In that year (1704) Dr. Isaac Watts preached here in the afternoons until 1708, when he removed to the new meeting house in Duke's Place.

Then followed, in 1708, a congregation under the oversight of James Maisters, who came hither from Joiners' Hall, who, with his successor Thomas Richardson, removed in 1723 to Devonshire Square. About 1741 Mr. Weatherley's congregation of General Baptists came here from Artillery Place, Spitalfields, and continued until the expiration of the lease, when they removed to Berry Street. A sect of Seventh Day Baptists also occupied the chapel on Saturdays, under the pastorate of Thomas Bampfield, "who died a martyr in Newgate in 1684." The church afterwards removed to Curriers' Hall.

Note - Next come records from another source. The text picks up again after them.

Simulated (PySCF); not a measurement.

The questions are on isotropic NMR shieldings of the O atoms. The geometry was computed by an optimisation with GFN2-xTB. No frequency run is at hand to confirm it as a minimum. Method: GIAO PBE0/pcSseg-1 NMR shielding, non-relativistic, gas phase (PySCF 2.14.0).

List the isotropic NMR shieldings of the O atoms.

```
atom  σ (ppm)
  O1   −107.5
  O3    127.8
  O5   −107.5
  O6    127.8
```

In 1779 a lease was taken of the chapel by Anthony Cole, a seceder from the Countess of Huntingdon's connection, who gathered together a numerous congregation, who assembled here until the expiration of the lease in 1799, when they removed to Founders' Hall.

Shortly after this the building was taken down, and all traces of it are now obliterated.

But that which rendered Pinners' Hall so conspicuous and celebrated in the annals of Nonconformity was the establishment of the Merchants' Lecture within its walls. In 1672, the Dutch war commenced, and Charles II. and his advisers, thinking it desirable that there should be peace at home in the religious world whilst there was war abroad, issued the memorable Declaration of Indulgence, in the preamble to which it was stated, "that there was very little fruit of all those forcible methods which had been used for seducing erring and dissenting persons, etc. His Majesty therefore, by virtue of his supreme power in matters ecclesiastical, took upon him to suspend all penal laws about them, declaring that he would grant a convenient number of public meeting places to men of all sects that did not conform, provided they took out licences, etc." This was welcomed by the Dissenters generally as a gracious act of toleration, but there were those amongst them who looked upon it as a stepping-stone to the re-introduction of Popery. Taking advantage of the indulgence, the Presbyterians and Independents who agreed in the fundamental principles of the Reformation, and in a desire to tear away from the Anglican Church the shreds of Popery which still adhered to it, met together, under the patronage of the merchants of London, and agreed to establish in Pinners' Hall a weekly lecture, to be preached on Tuesday mornings.

At first four Presbyterian and two Independent ministers, the most eminent of their day, were appointed to preach in turn. They were Drs. Bates, Manton, and Owen, and Messrs. Baxter, Collins, and Jenkyn, and for a time the lectures were continued with success and acceptance, and with tolerable unanimity, despite some little bickering on the questions of Predestination and Reprobation, occasioned by a sermon preached by Baxter, who defended his sermon in a tract entitled An Appeal to the Light, when Dr. Manton came forward and partially suppressed the clamour, but Baxter seceded.

A succession of distinguished ministers continued the lecture until 1694, when the Calvinistic question again cropped up, arising out of the reprinting of the works of Dr. Tobias Crisp, which were published under the editorship of his son in 1690, and written against by Mr. Williams, one of the lecturers. Discord sprung up, and an attempt was made to exclude him from the lectureship, upon which four of the lecturers,—Dr. Bates, and Messrs. Williams, Howe, and Alsop,—sent in their resignations, and set up an opposition lecture at Salters' Hall, at the same day and hour.

At the expiration of the lease the lecture was removed to Little St. Helen's, and afterwards to the chapel in New Broad Street, about 1780, but was very thinly attended.